Noah Eli Gordon


Review of Another Random Heart, by Sara Veglahn
(Sara Veglahn, Another Random Heart, Margin to Margin, 2003 <>. 25 pp.)


Although you might not be familiar with the work of poet Sara Veglahn, a recent implant to the east coast from Minneapolis MN, I'd wager that you've seen her likeness; depicted loosely in issue 12 of Brendan Lorber's Lungfull! magazine, the drawing, done during the July 2002 poetry festival in Boston, was reprinted in The Poetry Project Newsletter (#192, Dec.-Jan. 2003), and features the phrase, "wolves make it look easy," which just so happens to be the title for her as-of-yet unpublished manuscript from which this chapbook comes.

Another Random Heart, a 25 page prose-poem sequence, opens with the following sentence, "Scenes left on the cutting room floor flower into their own scenery." The sentence functions as a distillation for the entire poem, which has as its poetic template the combination of Barbara Guest's abstract lyricism, Leslie Scalapino's sequential structuring and Rosmarie Waldrop's investigatory ruminations. Veglahn's gestural poem unfolds not as the recreation of experience but as a consciousness responding to the cut-&-spliced scenes it finds itself submerged in. There is a distinctive intelligence moving throughout the poem, a set "I" from which the reader is able to glean only the subtle brushstrokes of the work's varying landscape, as one is never completely situated here.

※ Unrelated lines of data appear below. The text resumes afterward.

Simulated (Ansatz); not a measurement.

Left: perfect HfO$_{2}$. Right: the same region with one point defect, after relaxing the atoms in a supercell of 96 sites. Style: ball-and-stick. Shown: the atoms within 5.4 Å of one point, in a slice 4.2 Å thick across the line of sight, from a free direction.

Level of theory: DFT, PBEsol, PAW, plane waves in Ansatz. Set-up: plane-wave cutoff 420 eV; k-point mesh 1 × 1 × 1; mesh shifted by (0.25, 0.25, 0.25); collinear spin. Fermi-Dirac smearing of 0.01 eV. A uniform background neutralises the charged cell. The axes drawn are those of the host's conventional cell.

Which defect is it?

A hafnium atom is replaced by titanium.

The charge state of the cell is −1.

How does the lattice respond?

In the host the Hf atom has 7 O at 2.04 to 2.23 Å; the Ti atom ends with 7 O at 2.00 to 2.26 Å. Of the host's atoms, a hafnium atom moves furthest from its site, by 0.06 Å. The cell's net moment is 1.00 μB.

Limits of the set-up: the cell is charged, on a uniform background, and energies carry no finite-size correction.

In fact, the poem progresses in much the same way as one would stroll through an exhibit of paintings, the various pieces resonating and echoing with one another the further one gets, the difference being that here the paintings talk back. There is a "you" addressed throughout and an oftentimes ominous "they", a "they" who "want the document in their hands," and "want proof of their involvement." We're never told what document or exactly how "they" are involved, but this is precisely why the poem is able to consistently hold one's attention: its strikingly suggestive balance of randomness & inevitability allows one room to think, or, more poignantly, propels one into an atmosphere of thought; think of the character from Kurosawa's Dreams who literally strolls around inside of Van Gogh's paintings. Interestingly, the poem make direct references to the still-life paintings of CÚzanne.

It is difficult to cull a few representative lines from the work, as its paratactic construction imbeds meaning between the sentences, which vary from densely hyper-alterative ("Heat and happenstance have hoodwinked my eloquent schemes, but, like a glove, I've sequestered my half-silent sister in the alphabetic realm of immaculate order.") to shorter, truncated bursts. Nevertheless, here are the first three sentences from a later section:

Sometimes hunger precedes everything. The table does not need to be elevated but the breeze, it blows up a storm and there's a million wasps ready to burst out and flow beyond the ridgepole and the roof now layered in copper, where I walk as if swimming. An old taunting mechanism makes the laying on of hands seem like a new invention.

Evocative enough on its own, this passage accrues a contextual relevance because of the recurrence of particular nouns and concepts ( ridgepole, wasps, beyond, walking / swimming etc.) which appear scattered throughout the poem. Veglahn has created a matrix within which she is able to weave the distinctive musicality of Another Random Heart into, "a mainly plausible gesture provided by a wary eye."